This issue has been observed on OMPI 1.6 and 1.6.1 with openib btl but
not on 1.4.5 (tcp btl is always fine). The application is VASP and
only one specific dataset is identified during the testing, and the OS
is SL 6.2 with kernel 2.6.32-220.23.1.el6.x86_64. The issue is that
when a certain type of load is put on OMPI 1.6.x, khugepaged thread
always runs with 100% CPU load, and it looks to me like that OMPI is
waiting for some memory to be available thus appears to be hung.

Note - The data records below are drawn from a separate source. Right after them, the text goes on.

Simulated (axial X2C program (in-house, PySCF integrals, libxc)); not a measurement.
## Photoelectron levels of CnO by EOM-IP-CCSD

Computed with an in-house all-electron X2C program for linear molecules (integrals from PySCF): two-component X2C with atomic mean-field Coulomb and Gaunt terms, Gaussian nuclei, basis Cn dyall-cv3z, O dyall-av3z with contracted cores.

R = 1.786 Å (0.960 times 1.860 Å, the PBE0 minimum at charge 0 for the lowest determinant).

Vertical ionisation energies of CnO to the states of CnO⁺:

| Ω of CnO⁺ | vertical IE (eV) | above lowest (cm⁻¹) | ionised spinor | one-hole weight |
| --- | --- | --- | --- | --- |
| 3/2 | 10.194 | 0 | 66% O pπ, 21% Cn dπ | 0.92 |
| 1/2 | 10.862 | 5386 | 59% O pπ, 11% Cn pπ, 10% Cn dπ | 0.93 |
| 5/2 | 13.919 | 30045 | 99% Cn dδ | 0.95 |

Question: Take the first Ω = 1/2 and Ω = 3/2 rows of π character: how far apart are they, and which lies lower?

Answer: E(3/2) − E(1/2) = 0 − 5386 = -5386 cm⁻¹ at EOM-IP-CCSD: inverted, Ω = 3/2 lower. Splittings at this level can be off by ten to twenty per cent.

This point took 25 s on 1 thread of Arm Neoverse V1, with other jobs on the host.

Reducing the per node processes would sometimes ease the problem a bit
but not always. So I did some further testing by playing around with
the kernel transparent hugepage support.
1. Disable transparent hugepage support completely (echo never
>/sys/kernel/mm/redhat_transparent_hugepage/enabled). This would allow
the program to progress as normal (as in 1.4.5). Total run time for an
iteration is 3036.03 s.
2. Disable VM defrag effort (echo never
>/sys/kernel/mm/redhat_transparent_hugepage/defrag). This allows the
program to run as well, but the performance is horrible. The same
iteration takes 4967.40 s.
3. Disable defrag in khugepaged (echo no
allows the program to run, and the performance is worse than #1 but
better than #2. The same iteration takes 3348.10 s.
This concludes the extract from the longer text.